Review of Thomas Dublin and Kathryn Kish Sklar, ed.,
"Women and Social Movements in the United States, 1830-1930"

The following is a copy of a Spring 2001 review that appeared in
American Nineteenth Century History
.

       We have all heard about the explosion of information on the World Wide Web. But if you are looking for a website that will help you teach American Women's History, you will not find much. There are a number of reasons for this vacuum. Historians are still catching up in documenting the lives of women. Academic historians have been slow to build large-scale websites for teaching, research, or the general public. Good sites are often expensive to construct and history departments rarely have the resources necessary to do so. Grant writing is time consuming and web production is not rewarded by tenure or promotion. And universities are not institutionally organized to facilitate the kind of interdisciplinary teams requisite to creating complex, rich, and robust historical sites. We ought, therefore, to be especially grateful for the excellent site, 'Women and Social Movements in the United States, 1830-1930,' edited by Kathryn Kish Sklar and Thomas Dublin, distinguished scholars who both teach at the State University of New York at Binghamton.

       The goal of 'Women and Social Movements in the United States' is pedagogical, primarily designed for college faculty and students. Sklar and Dublin state their objectives on the home page: it is to 'offer students an opportunity to understand historical research and writing as an interpretive process based on documents.' Toward this end undergraduate and graduate students at Binghamton have put together twenty-two distinct projects. Each project poses a question and provides fifteen to twenty annotated documents that address that problem. In addition, the project editors provide fully footnoted essays of about 3,000 words contextualizing the issue and suggesting further readings. Sklar and Dublin intend to add a supplementary section that will help grade school and high school teachers employ this site.

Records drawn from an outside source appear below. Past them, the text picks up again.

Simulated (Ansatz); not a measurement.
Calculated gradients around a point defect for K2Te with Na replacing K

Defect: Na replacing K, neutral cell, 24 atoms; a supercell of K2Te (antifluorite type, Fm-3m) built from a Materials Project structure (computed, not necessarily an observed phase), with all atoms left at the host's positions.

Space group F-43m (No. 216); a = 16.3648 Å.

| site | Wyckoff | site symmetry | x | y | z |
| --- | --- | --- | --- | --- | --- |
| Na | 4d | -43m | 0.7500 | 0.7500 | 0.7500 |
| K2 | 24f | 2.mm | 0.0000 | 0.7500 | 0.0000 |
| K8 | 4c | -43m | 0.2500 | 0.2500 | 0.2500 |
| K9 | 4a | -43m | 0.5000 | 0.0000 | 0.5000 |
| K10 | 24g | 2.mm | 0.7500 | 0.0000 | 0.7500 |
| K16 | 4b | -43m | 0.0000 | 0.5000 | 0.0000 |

       The web has a number of obvious appeals for this kind of documentary reader. There is the issue of distribution. The web provides a way to disseminate this kind of collection free of charge - at least once schools have paid for the computers and connections. Sklar and Dublin have limited their programming to basic tools (mostly html) so that even early versions of Netscape or Internet Explorer will have no trouble displaying this entire site. Furthermore, by limiting the tools in their programming kit, they have kept down the cost of producing their site. Second, the web allows Sklar and Dublin to add on to their product periodically. The web is an extensible medium. They have gotten their project up and running, tested it out, promoted its use, and provided its resources, while working on further additions. The web is uniquely suited for this kind of serialized approach. Finally, Sklar and Dublin have included a search engine. Users can type in a word and bring up a list of where that word, either name or concept, appears. Thus the reader can type in 'rights' and find 269 responses. Or she can enter abolition and get thirty-five, abolitionist and get forty-six, or 'abolition*' and get seventy-three responses. She can then read the title of the document in which that word appears - and click to that document.

       The choice of documents has been shaped by the questions Sklar, Dublin, and their students consider important. This allows the authors to limit the number of documents they include in each section. While the questions are kept narrow and manageable, the range of textual choice is very broad, including reports, essays, newspaper articles and editorials, letters, speeches, sermons, petitions, and court testimony. Each document, moreover, is prefaced by a brief contextualizing paragraph. This all has its advantage. Students will not get lost in a superabundance of materials. Teachers will find it easy to assign limited readings appropriate for weekly assignments or short papers.

       In summary, this web site does a simple and effective job of putting on line a documentary reader conceived of, and fashioned in, the style of a traditional book. It is in the mold of the kind of works that college teachers have been assigning for years, indeed that publishers send round to college faculty hoping for course adoption. Despite its appearance in a new medium, it is a work shaped and formed by an older medium, and this has its advantages in terms of accessibility and use.

       This strategy, however, also has imposed limits. It is striking that only a few of these projects makes use of visual texts, yet the web is well suited to high quality digital representations of the visual, ranging from paintings to political cartoons to material culture. Nor is there any employment beyond the occasional chart of statistical data which computers are so adept at processing, such as church, census, or tax records. The length and complexity of the essays and documents makes one suspect that many of the students print out the materials rather than read them on screen, which adds to the cost of the product, albeit one largely absorbed by the student. The search engine is simple to use, but the reader is limited to seeking answers from the whole of the site, rather than any of the individual projects. Programmed in html, there is no use of other mark up languages that might allow for more flexible or interesting searches.

       In turn, this reflects the basic pedagogical approach of questions asked and documents provided. The web, however, does allow for a less directive and structured approach, an archive supplying a range of materials. These sorts of projects have advantages in the number and kind of questions that teachers and students can ask of their content, and the range and variety of materials may create a complex and robust medium, although their size and complexity may create problems for some users.

       In short, 'Women and Social Movements in the United States' provides teachers with a wonderful teaching tool. It is navigationally well structured, simple to use, and thoughtful in its choice of questions and documents. It is a site that will reward readers' time and attention.